It would be ironic if Cyprus, one of the smallest countries in Europe with little over a million people and about 0.5 per cent of the total EU economy, were to prove a key inflexion point in the crisis.
Cyprus needs about €10bn (£8.6bn) to recapitalise its banks and a further €7bn to €8bn for general government operations including debt servicing. While small in nominal terms and well within the EU's resources, the amount is large relative to Cyprus's GDP of €18bn.
The package proposed by the EU incorporates: privatisation of state assets; an increase in corporate taxes from 10 per cent to 12.5 per cent; withholding tax on capital income at 28 per cent; and restructuring of existing bank or sovereign debt.
Most controversially, ordinary consumers will face a "tax" on Cypriot bank deposits, amounting to a permanent writedown in the nominal value of their deposits. The deposit levy will be 6.75 per cent on deposits of less than €100,000 (the ceiling for EU deposit insurance) and 9.9 per cent on deposits above that amount. In return, depositors will receive shares in the relevant banks.

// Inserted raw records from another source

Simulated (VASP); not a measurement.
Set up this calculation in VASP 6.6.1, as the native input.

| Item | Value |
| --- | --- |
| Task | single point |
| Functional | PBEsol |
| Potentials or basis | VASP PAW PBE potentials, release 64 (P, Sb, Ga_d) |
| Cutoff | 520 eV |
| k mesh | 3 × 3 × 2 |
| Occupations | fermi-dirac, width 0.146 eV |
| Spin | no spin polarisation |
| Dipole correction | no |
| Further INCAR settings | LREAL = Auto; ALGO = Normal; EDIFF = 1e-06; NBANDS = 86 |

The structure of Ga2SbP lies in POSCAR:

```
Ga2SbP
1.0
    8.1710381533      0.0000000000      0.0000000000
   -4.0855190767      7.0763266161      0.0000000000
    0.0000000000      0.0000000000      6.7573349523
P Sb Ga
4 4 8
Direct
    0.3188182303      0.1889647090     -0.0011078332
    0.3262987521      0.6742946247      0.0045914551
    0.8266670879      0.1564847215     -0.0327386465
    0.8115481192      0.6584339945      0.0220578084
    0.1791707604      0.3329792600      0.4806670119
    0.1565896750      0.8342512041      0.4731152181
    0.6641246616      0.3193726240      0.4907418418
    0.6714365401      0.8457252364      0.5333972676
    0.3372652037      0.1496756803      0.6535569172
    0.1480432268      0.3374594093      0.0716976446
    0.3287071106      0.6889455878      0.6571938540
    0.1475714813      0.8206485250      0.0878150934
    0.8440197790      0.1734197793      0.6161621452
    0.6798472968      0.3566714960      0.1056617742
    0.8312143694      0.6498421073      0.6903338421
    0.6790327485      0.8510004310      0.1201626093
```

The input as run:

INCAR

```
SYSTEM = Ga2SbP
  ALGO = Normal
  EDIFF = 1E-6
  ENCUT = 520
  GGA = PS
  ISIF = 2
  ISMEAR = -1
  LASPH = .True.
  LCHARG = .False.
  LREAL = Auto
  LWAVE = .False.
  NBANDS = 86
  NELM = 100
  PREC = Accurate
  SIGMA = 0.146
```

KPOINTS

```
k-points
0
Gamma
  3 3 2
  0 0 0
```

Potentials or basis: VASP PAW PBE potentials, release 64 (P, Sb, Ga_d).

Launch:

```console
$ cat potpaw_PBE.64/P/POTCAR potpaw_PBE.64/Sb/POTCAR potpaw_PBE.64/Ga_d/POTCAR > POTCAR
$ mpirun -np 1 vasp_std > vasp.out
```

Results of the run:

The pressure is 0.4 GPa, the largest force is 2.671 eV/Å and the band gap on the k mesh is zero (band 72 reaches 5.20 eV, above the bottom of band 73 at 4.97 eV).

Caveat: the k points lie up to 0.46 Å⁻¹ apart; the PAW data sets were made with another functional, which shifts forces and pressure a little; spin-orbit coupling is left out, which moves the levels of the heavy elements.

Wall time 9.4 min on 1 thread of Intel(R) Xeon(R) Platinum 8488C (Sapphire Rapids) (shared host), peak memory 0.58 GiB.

The unprecedented writedown of bank deposits, expected to raise about €5.8bn, is motivated by a number of factors:
l International Monetary Fund (IMF) participation requires the debt level to be sustainable. The writedowns cut debt and reduce the size of the required EU bailout to €10bn.
l Cypriot banks have only limited amounts of subordinated or senior unsecured debt. That means a writedown of bondholders would raise less than €2bn, well below the required amount.
l As was the case in the 2012 Greek debt restructuring, the European Central Bank (ECB) and other official lenders are unwilling to take losses on their exposure, requiring the depositors to take a haircut.
l Restructuring the sovereign debt of Cyprus is risky because many of the bonds are governed by English law. Any attempt to restructure these while insulating official creditors from losses would invite litigation.
l Germany, Finland and the Netherlands are increasingly concerned about losses on bailout loans. The German Chancellor, Angela Merkel, does not want concern about actual cash losses to German taxpayers to affect her prospects in the September elections.
l Germany wants to prevent any bailout fund flowing to Russian depositors such as oligarchs or organised criminals who have used Cypriot banks to launder money.
Whatever the case in favour of the Cyprus package, it risks significant side-effects.
First, it may trigger capital flight from banks in Greece, Portugal, Ireland, Italy and Spain, based on depositor concerns about a similar loss of capital in any future bailout.
If depositors withdraw funds in significant amounts and capital flight accelerates, the ECB, national central banks and governments will have to intervene, funding affected banks and potentially restricting withdrawals and funds transfers.
Second, the Cyprus deposit tax will make it increasingly difficult for European banks, especially in vulnerable countries, to raise new deposits or issue bonds.
Third, the Cyprus arrangements undermine the credibility of the ECB, the EU and measures announced last year to combat the crisis, which have underpinned the recent relative stability.
After Cyprus, it will be politically difficult for countries such as Italy and Spain to ask for EU and ECB assistance, knowing that if a future debt restructuring is necessary then domestic taxpayers face a loss on their bank deposits.
The EU's much-vaunted banking union was rightly criticised for failing to provide sufficient funds to undertake any required re-capitalisation of banks as well as the lack of a consistent deposit protection scheme across the eurozone. Cyprus highlights these shortcomings.
Fourth, the Cyprus package highlights the increasing reluctance of stronger eurozone economies to support weaker members.
Within Cyprus, the ability of the recently elected government of President Nicos Anastasiades to pass the necessary enabling legislation is unclear, given its lack of a clear parliamentary majority and especially after Mr Anastasiades pledged that he would "never" accept a haircut of deposits as a condition for a bailout.
If Cyprus does not agree, a default is likely and the economy may collapse very rapidly. Businesses would face bankruptcy, many banks would fail and most Cypriots would lose their savings.
Irrespective of the fate of Cyprus, the solution adopted will exacerbate the eurozone crisis. Unfortunately, with each attempt at a resolution, as shown by the proposed Cyprus package, the measures have become the problem rather than a solution.
Satyajit Das is a former banker and author of "Extreme Money" and "Traders Guns & Money"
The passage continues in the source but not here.